This link will open the website, load my schematic, and run it on your computer. (Click Allow to load the Java applet.)

https://tinyurl.com/d9dkteb

You can change things around at will. Right-click on a component to bring up an edit window.

2.

For decades the conventional advice has said don't put led's in parallel...
that is, unless a balancing resistor is installed at each led (as shown in the article you linked to, page 14 circuit B).

However in recent years it appears that manufacturers have become able to achieve closer matching of current versus voltage, at least in the same batch of led's. A few have found a way to gang led's in parallel, by applying some esoteric knowledge which still looks like magic to the rest of us. (The simplified version is shown on Page 14 circuit A, using one safety resistor.)
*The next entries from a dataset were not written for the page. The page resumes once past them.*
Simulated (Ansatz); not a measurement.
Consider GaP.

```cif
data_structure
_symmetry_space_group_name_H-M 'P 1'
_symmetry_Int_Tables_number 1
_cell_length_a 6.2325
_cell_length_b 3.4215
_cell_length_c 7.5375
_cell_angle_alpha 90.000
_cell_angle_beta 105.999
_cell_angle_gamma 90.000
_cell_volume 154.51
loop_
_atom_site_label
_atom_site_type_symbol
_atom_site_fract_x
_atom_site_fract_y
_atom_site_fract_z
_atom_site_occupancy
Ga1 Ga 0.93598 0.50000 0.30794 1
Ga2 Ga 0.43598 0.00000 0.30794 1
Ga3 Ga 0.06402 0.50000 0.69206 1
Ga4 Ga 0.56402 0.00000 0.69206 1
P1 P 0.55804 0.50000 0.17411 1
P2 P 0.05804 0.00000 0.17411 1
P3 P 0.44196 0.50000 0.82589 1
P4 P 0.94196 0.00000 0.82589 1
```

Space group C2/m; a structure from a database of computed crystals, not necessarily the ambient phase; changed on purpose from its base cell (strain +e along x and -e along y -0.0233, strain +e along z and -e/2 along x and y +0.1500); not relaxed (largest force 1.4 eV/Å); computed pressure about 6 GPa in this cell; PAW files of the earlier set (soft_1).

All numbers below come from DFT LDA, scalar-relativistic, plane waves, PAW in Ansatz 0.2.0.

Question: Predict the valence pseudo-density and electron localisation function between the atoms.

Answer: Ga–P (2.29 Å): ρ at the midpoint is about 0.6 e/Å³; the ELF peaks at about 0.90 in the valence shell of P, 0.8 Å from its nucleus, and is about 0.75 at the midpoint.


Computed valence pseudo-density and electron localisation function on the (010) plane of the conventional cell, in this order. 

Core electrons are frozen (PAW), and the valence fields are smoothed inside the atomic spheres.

I think it was SunnySkyGuy who explained the way to successfully run bright led's in parallel.

 

[thinkanish]

Hi guys,
You are right. The lamp contains a boost circuit which converts the 5 volts to 22volts for supplying the 6 LEDs. There are two channels from the circuit board each channel outputs 22volts and each channel supplies power for 6 LEDs in series. I can tap the connections from the LED terminals. Also, I came out with a schematic to interface it with the microcontroller. But i am not sure whether it will work. Will post the schematic soon.

EDIT:
Here is the schematic I thought of:


Now my question is this: Is the above configuration reliable/feasible?
And my idea is to give the base each transistor to a MCU pin. And the program is to consecutively writing "1" on each pin in cyclic order thus turning on the tansistor which provides a short. Now, the short which again lights up the circuit can be taken as the place of defective LED. Can this be implemented?

Regards,
Anish

 

[BradtheRad]

Here is the schematic I thought of:
View attachment 82504

Now my question is this: Is the above configuration reliable/feasible?
And my idea is to give the base each transistor to a MCU pin. And the program is to consecutively writing "1" on each pin in cyclic order thus turning on the tansistor which provides a short. Now, the short which again lights up the circuit can be taken as the place of defective LED. Can this be implemented?

Regards,
Anish

The idea is clever.

I tried a simulation.



I assumed the mcu outputs a 5V signal.

As you intended, the 5V signal is high enough to turn the bottom 1 or 2 transistors on and off. The scope traces show that current flows from the bottom 2 clock signals, turning on the transistors.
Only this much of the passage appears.